But did He not definitely command His disciples to engage in the Gentile work after His departure? Certainly He did not do so according to the modern critical view of the Gospels. But even if the great commission of Matt. xxviii. 19, 20 be accepted as an utterance of Jesus, it is by no means clear that the question of Gentile liberty was settled. In the great commission, the apostles are commanded to make disciples of all the nations. But on what terms were the new disciples to be received? There was nothing startling, from the Jewish point of view, in winning Gentile converts; the non-Christian Jews, as has just been observed, were busily engaged in doing that. The only difficulty arose when the terms of reception of the new converts were changed. Were the new converts to be received as disciples of Jesus without being circumcised and thus without becoming members of the covenant people of God? The great commission does not answer that question. It does indeed mention only baptism and not circumcision. But might that not be because circumcision, for those who were to enter into God's people, was a matter of course?

In a number of His utterances, it is true, Jesus did adopt an attitude toward the ceremonial Law, at least toward the interpretation of it by the scribes, very different from what was customary in the Judaism of His day. "There is nothing from without the man," He said, "that entering into him can defile him: but the things which come out of him, those are they that defile the man" (Mark vii. 15). No doubt these words were revolutionary in their ultimate implications. But there is no evidence that they resulted in revolutionary practice on the part of Jesus. On the contrary, there is definite reason to suppose that He observed the ceremonial Law as it was contained in the Old Testament, and definite utterances of His in support of the authority of the Law have been preserved in the Gospels.

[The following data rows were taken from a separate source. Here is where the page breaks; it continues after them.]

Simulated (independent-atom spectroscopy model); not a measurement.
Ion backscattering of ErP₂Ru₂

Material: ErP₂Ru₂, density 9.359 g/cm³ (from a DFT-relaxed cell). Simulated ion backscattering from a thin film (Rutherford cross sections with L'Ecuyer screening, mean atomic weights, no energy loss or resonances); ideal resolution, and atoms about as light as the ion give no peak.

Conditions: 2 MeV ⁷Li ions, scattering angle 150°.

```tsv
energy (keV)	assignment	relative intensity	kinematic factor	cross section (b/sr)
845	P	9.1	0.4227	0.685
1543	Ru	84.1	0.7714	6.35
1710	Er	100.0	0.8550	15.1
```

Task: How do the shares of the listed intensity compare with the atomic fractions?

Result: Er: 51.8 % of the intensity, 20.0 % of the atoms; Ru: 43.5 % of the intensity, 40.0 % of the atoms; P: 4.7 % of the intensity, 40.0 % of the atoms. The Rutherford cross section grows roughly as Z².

The disciples, therefore, were not obviously unfaithful to the teachings of Jesus if after He had been taken from them they continued to minister only to the lost sheep of the house of Israel. If He had told them to make disciples of all the nations, He had not told them upon what terms the disciples were to be received or at what moment of time the specifically Gentile work should begin. Perhaps the divine economy required that Israel should first be brought to an acknowledgment of her Lord, or at least her obduracy established beyond peradventure, in accordance with the mysterious prophecy of Jesus in the parable of the Wicked Husbandmen,[5] before the Gentiles should be gathered in. At any rate, there is evidence that whatever was revolutionary in the life and teaching of Jesus was less evident among His disciples, in the early days of the Jerusalem Church. Even the Pharisees, and at any rate the people as a whole, could find nothing to object to in the attitude of the apostles and their followers. The disciples continued to observe the Jewish fasts and feasts. Outwardly they were simply loyal Jews. Evidently Gentile freedom, and the abolition of special Jewish privileges, had not been clearly established by the words of the Master. There was therefore still need for the epoch-making work of Paul.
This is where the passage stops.